Downtown San Diego's redevelopment arm can no longer conduct closed-door meetings to discuss eminent domain litigation, a California appeals court ruled yesterday.
Mel Shapiro, a Hillcrest resident and government watchdog, went to court in 2004 against the Centre City Development Corp. board over its practice of discussing eminent domain in private meetings.
The board advises the City Council on downtown redevelopment and planning. The council, sitting as the San Diego Redevelopment Agency, has final say on redevelopment matters.
Shapiro argued that the board's private meetings with the council's lawyers violated the Ralph M. Brown Act, the state's open-meeting law.
Superior Court Judge Richard E.L. Strauss ruled against Shapiro, finding that the board acts on behalf of the council.
The San Diego-based 4th District Court of Appeal reversed Strauss yesterday, saying the board "may not meet in closed session" to discuss the redevelopment agency's eminent domain lawsuits.
Eminent domain is the government's power to take private property for public uses.
The unanimous conclusion of the three-judge appeals panel is included in its published decision, so it can be cited as precedent in California cities with similar development corporations.
The panel said, "We are constrained by the plain language of the Brown Act to conclude that CCDC may not meet in closed session with the agency's counsel to discuss pending litigation to which CCDC is not a party."
Peter Hall, president of the Centre City Development Corp., said his board "is going to want to discuss this with counsel before we have any formal reaction or position about what it means to us."
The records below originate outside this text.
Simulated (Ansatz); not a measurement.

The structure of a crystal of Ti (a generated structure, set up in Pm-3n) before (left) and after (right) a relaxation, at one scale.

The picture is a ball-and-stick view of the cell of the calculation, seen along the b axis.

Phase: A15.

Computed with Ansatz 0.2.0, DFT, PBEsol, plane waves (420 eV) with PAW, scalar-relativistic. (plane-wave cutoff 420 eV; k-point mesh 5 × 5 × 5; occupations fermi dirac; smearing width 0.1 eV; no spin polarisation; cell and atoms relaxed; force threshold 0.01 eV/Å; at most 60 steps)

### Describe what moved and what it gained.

City Attorney Michael Aguirre called the ruling "a wonderful advancement of the public's right to know."
Too many of San Diego's commissions and agencies "have forgotten that they are public agencies, and they have to conduct their business in public," he said.
Shapiro, 78, sent out an e-mail proclaiming: "I WON!"
Shapiro successfully sued City Council in 2002 for meeting illegally in private.